So, my faith began to waiver, and once again I found myself questioning God. Feeling like a puppet with God as my puppet master. Though as it was pointed out to me, God, my higher power, is whatever I chose him to be. I am still at a disconnect sometimes with my higher power now and the one I cursed back then. They are not the same- and they can never be the same. My higher power is gentle, but stern. He is forgiving, loving, merciful and my God of old to me was cold, judgmental and ruthless. He took, but never gave and so I turned my back on him years ago.
My recent disconnect came in the form of what I thought I wanted and needed and the isms of my faith. The God will give you what you need, but not what you want. That’s not the whole truth. God will give me what I want when it's good for me, but he will always supply my needs. That sentence started the discourse that led to a greater understanding for me. God gave me the answers I sought through my daily reflections and meditation.
This is what I learned God gave me what I wanted many times over, most of the time what I asked for was Love. I was given many opportunities for love, but my flaw was I had no idea what to do with the gifts he was giving me. What I thought I wanted was given to me, but I was unable to appreciate these gifts, this love, these people, and so I squandered them. Talk about a hard lesson about yourself. I wanted to blame God for never giving me my wants, but it was I that struggled to keep what I wanted. My traumas, my alcoholism, my anger, resentments, anything and everything that kept me disconnected from God and myself were always the barriers to truly appreciating these gifts.

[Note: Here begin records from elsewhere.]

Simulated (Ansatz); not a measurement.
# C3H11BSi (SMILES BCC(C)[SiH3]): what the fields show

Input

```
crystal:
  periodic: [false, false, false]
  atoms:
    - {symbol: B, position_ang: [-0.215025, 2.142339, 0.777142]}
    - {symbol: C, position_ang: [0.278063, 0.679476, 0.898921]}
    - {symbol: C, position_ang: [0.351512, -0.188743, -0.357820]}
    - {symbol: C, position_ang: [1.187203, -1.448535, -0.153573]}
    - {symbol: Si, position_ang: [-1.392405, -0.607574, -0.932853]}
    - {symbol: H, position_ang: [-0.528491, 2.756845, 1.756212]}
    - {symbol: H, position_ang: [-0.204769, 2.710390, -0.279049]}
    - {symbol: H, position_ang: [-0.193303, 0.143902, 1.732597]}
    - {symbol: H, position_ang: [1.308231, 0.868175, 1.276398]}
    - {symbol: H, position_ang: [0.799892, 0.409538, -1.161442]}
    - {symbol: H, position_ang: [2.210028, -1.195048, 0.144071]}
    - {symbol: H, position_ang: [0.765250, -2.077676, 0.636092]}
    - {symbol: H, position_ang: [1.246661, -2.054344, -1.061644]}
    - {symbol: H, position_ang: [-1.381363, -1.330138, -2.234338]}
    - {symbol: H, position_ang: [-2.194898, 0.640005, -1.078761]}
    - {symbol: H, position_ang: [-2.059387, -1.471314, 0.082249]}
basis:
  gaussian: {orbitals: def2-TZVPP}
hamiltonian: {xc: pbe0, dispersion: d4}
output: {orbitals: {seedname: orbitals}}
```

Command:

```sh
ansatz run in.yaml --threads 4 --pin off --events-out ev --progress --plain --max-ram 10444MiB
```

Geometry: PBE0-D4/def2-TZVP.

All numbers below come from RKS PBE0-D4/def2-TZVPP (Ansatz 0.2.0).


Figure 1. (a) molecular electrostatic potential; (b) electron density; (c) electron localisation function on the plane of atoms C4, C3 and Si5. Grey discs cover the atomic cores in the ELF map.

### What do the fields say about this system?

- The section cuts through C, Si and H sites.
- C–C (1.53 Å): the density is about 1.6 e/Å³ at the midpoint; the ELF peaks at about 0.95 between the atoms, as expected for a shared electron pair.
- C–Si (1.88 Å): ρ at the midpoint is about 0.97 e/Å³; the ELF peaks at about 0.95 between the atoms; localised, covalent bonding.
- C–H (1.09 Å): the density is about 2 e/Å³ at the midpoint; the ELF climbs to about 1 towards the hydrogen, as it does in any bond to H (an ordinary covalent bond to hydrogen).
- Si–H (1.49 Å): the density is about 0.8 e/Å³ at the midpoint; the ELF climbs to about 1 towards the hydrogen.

I was given love, and God placed many women into my life. I couldn’t appreciate them the way they needed to be, and I couldn’t love them the way they deserved to be. Because it was I that didn’t know how to love, how to appreciate, and these were failures of my character not God's failures. No one wants to take responsibility for their failures or even acknowledge that gaping hole inside was made by none other than me. Well, it was and I'm here to say I'm all the better for it. I've had a gift for writing since I was a child, but I never knew what to do with it. It wasn’t until sobriety that I found a real appreciation for the power of my own words. The simple matter is my heart and soul can be found in my words and stories because I found a way to be honest with myself. So, my season isn't just about rediscovering my gifts in sobriety, but learning how to appreciate the ones I’ve been given and have yet to receive.
In the end I pray for this, I pray we find gratitude and appreciation for the things we have been given by our higher powers. I pray we recognize our own defects in the course of our stories and come to a place of greater understanding. I want everyone to remember that God will gives us what we want when it is good for us because he is a kind and gentle God. Sometimes he will even give us what we want when it isnt good because it will teach us a lesson we needed to learn. These lessons help us appreciate what was given, and often times taken away.